My Black Friday sale is just wrapping up as I write this. I’ve spent most of the last three days processing orders and I have 21 more to pack.
I’ve been selling crafty things online for 10 years and it’s taken me that long to have a truly successful holiday sale. There were years when I wasn’t organized and didn’t plan for a sale – all these Black Friday emails would suddenly arrive in my inbox and take me by complete surprise. There were years when I did plan for a sale only to have disappointingly few customers. This year my sale was a success. I offered 25% off plus free shipping for orders over $50 over three days (Black Friday through Cyber Monday) and I made $2740.71.
First, a few words about setting up the sale. Last year I offered a 25% off coupon code for my shop and although it’s easy to set up I found that it required a lot of intensive customer service; many people forgot to use the code and then emailed me asking for a 25% refund. This year I just discounted everything by 25% with no coupon code which was much easier.
I read an article recently that said it was a good idea to offer free shipping for purchases above a certain amount because people will likely add items to their cart in order to qualify for free shipping. I tried it this year by offering free shipping for orders over $50 and it worked really well. I had lots of orders just over the $50 threshold.
Here are some thoughts about what it takes to run a successful holiday sale:
Building a customer base takes constant effort over the long-term. I think this can be hard to accept, but the truth is that finding an audience for your work and then nurturing that audience is something you need to do every day all year even when it feels totally fruitless. Writing my newsletter takes at least half a day of work each week. Sometimes I ask myself, “Why am I doing this? It takes forever.” Then I have a big sale and I remember why. I began this year with 4,000 newsletter subscribers and now I have 8,800. Constant effort over the long-term.
This is a report I generated with WooCommerce, the shopping cart on my site showing sales over the last seven days. The first spike? That was on Friday when the special Black Friday edition of my newsletter went out. The dip was Saturday and Sunday. The second spike? That was the “last day of the sale” reminder email that went out on Monday. The urgency of the sale ending made that spike higher than the first.

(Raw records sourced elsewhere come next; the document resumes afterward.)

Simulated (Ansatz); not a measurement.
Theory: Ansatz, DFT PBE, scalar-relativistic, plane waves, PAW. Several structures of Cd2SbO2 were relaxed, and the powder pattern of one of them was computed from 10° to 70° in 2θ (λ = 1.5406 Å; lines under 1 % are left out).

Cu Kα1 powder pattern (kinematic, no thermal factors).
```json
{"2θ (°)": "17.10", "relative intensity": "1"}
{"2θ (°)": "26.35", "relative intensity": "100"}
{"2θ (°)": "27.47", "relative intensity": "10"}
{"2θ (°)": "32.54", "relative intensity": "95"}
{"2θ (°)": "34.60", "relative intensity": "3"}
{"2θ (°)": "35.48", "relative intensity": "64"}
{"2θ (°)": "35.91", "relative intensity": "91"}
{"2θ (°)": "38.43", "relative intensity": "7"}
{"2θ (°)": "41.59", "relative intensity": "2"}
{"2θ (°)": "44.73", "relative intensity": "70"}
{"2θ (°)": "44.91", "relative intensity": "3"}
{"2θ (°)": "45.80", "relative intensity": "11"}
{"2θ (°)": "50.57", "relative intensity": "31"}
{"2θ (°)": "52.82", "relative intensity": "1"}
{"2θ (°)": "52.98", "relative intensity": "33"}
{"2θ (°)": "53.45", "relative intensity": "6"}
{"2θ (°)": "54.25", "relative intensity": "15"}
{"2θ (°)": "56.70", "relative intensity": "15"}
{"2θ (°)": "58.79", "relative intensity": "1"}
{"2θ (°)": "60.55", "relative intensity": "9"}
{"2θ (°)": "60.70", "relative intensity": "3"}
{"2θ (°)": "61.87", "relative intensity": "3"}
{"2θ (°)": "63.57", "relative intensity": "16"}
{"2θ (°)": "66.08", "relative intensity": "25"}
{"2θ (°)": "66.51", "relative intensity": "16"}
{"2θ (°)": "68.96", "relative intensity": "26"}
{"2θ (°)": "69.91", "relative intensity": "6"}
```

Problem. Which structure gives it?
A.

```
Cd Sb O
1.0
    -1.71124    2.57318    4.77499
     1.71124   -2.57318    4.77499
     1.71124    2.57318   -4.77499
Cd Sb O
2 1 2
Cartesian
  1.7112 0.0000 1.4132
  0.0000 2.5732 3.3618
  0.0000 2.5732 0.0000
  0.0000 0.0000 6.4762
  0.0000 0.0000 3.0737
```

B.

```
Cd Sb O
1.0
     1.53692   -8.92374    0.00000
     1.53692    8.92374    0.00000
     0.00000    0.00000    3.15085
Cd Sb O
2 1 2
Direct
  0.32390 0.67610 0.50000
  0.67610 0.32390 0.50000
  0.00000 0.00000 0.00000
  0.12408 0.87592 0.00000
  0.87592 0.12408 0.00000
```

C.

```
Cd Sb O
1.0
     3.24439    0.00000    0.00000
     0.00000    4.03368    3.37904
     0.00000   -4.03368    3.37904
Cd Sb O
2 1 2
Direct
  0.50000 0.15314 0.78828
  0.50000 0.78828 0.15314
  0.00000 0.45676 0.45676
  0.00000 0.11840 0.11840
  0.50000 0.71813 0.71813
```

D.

A few lessons here. First, don’t worry about bothering your customer base by telling them about your sale. Will you annoy some people? Yes. 50 people unsubscribed from my newsletter. But here’s the thing – they weren’t ever going to buy anything anyway. I pay MailChimp for every subscriber so it’s best to keep my list lean. And in that same period of time 77 new people subscribed so it’s okay! Not everyone on my list bought something, but those who stuck around understand that I run a business. They expect holiday sales emails and they’re okay with them.
I put a coupon code for the same discount in my Etsy shop announcement, but didn’t promote it in my newsletter at all. Here’s what my Etsy sales look like during these same seven days:
My Etsy shop made $268.80 – that’s $2,000+ less than my own online shop. This shows the value of building an audience. Wherever you’ve put your long-term effort – Facebook or Instagram or an email newsletter – you’ve got to tell them about your sale. If you don’t promote it nothing happens.
Develop an efficient system. I need to buy a label printer. Printing shipping labels on my laser printer, cutting them out and gluing them to packages takes too much time. 2016 is the year I get a Dymo!
There will always be customers who are upset. “I bought this yesterday at full price and now I see it’s on sale.” No matter when you run your sale, someone will be angry. I love this piece by Elizabeth from Forgotten Cotton about how to handle disgruntled customers. The short answer? Always reply with grace.
Accept help. On Friday Charlie looked at the stack of shipping labels I was printing and offered to help me pack orders. It felt really weird at first. I’ve never had anyone help me before. Once I showed him around it was great and it makes me think I could hire someone to help me next year.
Pre-package things as much as you can. Last Sunday morning I sat on Josephine’s floor while she played and pre-packed and labeled bags of eyes. This was time well spent.
Have tech help on hand. When my sale launched on Friday I was on a ferry crossing Long Island Sound with no wifi. I spent the rest of the day in an assisted living facility visiting with my father-in-law. When I got emails on my phone from customers who were having trouble checking out, I contacted Sarah Bailey who helps me with my website. She was able to log on and fix things throughout the day.
This year’s sale marked a milestone for me. In 2004 I left the traditional workforce to raise my children. While at home I accidentally started a tiny business. 11 years later I’ve exceeded the income I was making as a public school teacher. I did it! What I love best is that this is a bicycle I pedal entirely on my own. I make every decision and I generate every dollar that comes in. It’s exhausting at times, but I’m really motivated by the direct correlation between what I do and what I earn.